Short Answer: We won't have to worry about the Galactic Empire any time soon.
Long Answer: First we have to consider some of the properties of a Type III civilization - or, to maybe put it better, what kinds of things it would do. Some are shared properties of Type II civilizations, but on a larger scale. You can probably list some off the top of your head:
- Advanced interstellar travel
- Large-scale engineering projects
- The ability to capture energy from stars, black holes, and pretty much any other source you can think of.
- Lots and lots and lots of signals
- Colonies on most star systems
- The intelligence to not contact us
You can extrapolate #1 from just about every science fiction movie ever made. But I don't mean anything like the starship Enterprise, or the Death Star. To become a Type III civilization, a civilization first has to reach Type II status. What does that entail? Well, among a lot of other things, shunning war. I know that might be hard to believe, but think about this: Could a single nation get off this planet on a large scale all by itself?
A good example is the International Space Station. To get the project going, it needed the combined help of the U.S., Russia, Japan, China, and the E.S.A. Admittedly, we're entering a new age of space travel. SpaceX, Blue Origin, Virgin Galactic, Reaction Engines, and other companies are showing that they can get people and things to orbit or suborbital trajectories. Maybe an entire country isn't needed to do something grand; maybe a single company can do it.

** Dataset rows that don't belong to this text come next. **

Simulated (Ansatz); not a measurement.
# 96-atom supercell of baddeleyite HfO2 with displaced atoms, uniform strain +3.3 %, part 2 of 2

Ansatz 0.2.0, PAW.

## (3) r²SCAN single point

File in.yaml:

So I can conclude that any spacecraft we find from such a civilization would most likely be peaceful - a passenger ship, perhaps, or a freighter. Such a craft would be hard to detect - admittedly, we have trouble finding anything the size of a planet or smaller, once we get outside our Solar System! But that brings us to #2: Large-scale engineering.
Picture the Death Star. "That's no moon!" Yep, and it looks - from afar - a lot like one. Type III civilizations would have the capacity to build such structures - for peace, likely (see #1) - and these would be a lot easier to detect. Wait. Didn't I just say that anything the size of a planet or smaller would be hard to detect? Yep. But a Type III civilization wouldn't be limited to making small faux moons. Planet-sized objects, or bigger (we'll get to that in #3). How could we detect such objects? Well, if they're big enough, we could find them the same way we find (if we're lucky) exoplanets - transits of the primary star, wobbles in the star's orbit, etc. There is another way, though - for specialized creations.
Ah, 3#. Energy-collecting devices. A quick Internet search of "Dyson sphere" should give you a good idea of what I mean (and if that's not enough, you can see Dyson's original paper or see this question). Dyson spheres/rings/any-other-configuration-you-can-think-of would affect the star whose light they were collecting, and we could figure out if the object in question was a Dyson sphere (see the "Dyson sphere" question). But a Type III civilization could transcend that (Dyson spheres are often cited as the trademark of a Type II civilization). Imagine collecting the energy of jets emitted from the accretion disk of a black hole - not an easy job, but still possible.
Up next: signals. Humans have been emitting radio waves since Marconi (okay, he wasn't the only one) turned on his transmitter. Over 100 years later, we're still going at a pretty good rate. A civilization would need millennia to reach Type III status, and should have emitted a bunch of signals along the way. Also, such a civilization would have spread out, and should be emitting them today. Now, the galaxy's a pretty big place. It is tens and tens of thousands of light years in diameter (although there is a debate about where the galaxy ends), so our radio waves won't have reached much of the galaxy. But a Type III civilization should, theoretically, be almost everywhere, and we should have gotten messages (even inadvertent ones) long ago. Unless you think the "Wow" signal was actually a message, there's not a lot of hope. You hit the nail on the head with your SETI remark.
For the next (#5) property, we turn to . . . well, just about any sci-fi show ever made (again). What would Star Wars or Star Trek be without colonies all over the galaxy? Technically, the definition of a Type III civilization is one that merely uses all the galaxy's energy; it doesn't have to be all over. But it's not much of a conceptual leap to realize that such a civilization would actually have to be pretty much everywhere in the galaxy in order to collect all that energy. So we should, in theory, have a decent chance of stumbling upon a colony if we headed to any star. Is that going to happen any time soon? Nope. So there goes that method.
The last property is something of a joke, but also something of a parting message. As Calvin (from the comic strip Calvin and Hobbes) once said,
Sometimes I think the surest sign that intelligent life exists elsewhere in the universe is that none of it has tried to contact us.
But think about it. We're a pretty violent race. Just turn on the evening news. Remember what I said before: advanced civilizations may not want to contact us. So even if we don't receive any messages, or find any Dyson spheres, of fail to find evidence of any kind, doesn't mean that we're alone on the Milky Way. Unlikely? Yep. But plausible? Yep.
So, to summarize: There are a bunch of different properties that would scream "Advanced civilization" at you. We could detect them by looking at their effects on stars, by searching the sky for radio waves, or by simply hopping over to a few nearby star systems. But being as we really haven't found anything yet: We can conclude, with reasonable certainty, that there is/are no Type III civilizations in our galaxy.